An humourous Falstaff character, and true raconteur, his wonderful stories held crowds spellbound and his appetite for life was literally observed in his love of fine cuisine (Neubauer knew the best places to eat at all the racing venues) even language barriers collapsed at the feet of this larger than life persona.
On one occasion, 1939 European champion Hermann Lang remembered, at midnight during a cruise Neubauer entertained fellow passengers in his swimwear. Festooned with seaweed and algae he depicted himself as the sea god Neptune making speeches in Italian and scattering the "fruits of the sea floor" at the feet of the onlookers..... that is to say he distributed tins of sardines!

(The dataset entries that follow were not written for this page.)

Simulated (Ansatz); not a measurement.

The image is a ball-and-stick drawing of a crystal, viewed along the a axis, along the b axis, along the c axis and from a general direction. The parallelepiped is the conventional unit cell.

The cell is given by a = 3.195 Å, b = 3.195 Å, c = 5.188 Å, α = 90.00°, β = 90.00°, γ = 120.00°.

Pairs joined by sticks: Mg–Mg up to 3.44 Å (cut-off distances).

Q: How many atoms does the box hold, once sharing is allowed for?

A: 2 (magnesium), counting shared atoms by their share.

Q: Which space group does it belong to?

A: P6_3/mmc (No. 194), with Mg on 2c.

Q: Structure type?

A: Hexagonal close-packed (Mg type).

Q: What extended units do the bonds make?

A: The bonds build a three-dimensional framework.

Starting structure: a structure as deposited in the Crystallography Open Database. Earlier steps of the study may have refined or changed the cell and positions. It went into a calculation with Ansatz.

“Don Alfredo”, or "the big man", was an oddly incongruous man. A heavyweight character swinging his arms and waving flags in a hearty display of single-minded discipline, thoroughly enjoying victory, throwing hats and dancing. But in defeat all the outsized manager 's conviviality evaporated and 245lbs of Teutonic wrath could descend upon any guilty parties within the team. He was strict but fair, held few grudges and soon forgot any problems when the team was back hard at work on winning again.
Neubauer was a great judge of drivers, the Ken Tyrrell or Eddie Jordan of his day. He had his own little ways to pick them too, such as giving a new test driver a friendly pat on the back. It wasn't for encouragement but part of the test itself, Neubauer was checking if the driver was nervous and sweating! On one occasion he told the team to send Walter Bäumer out on worn tyres, his reasoning being :-
"if he can manage a lap on those tyres, he'll be our man."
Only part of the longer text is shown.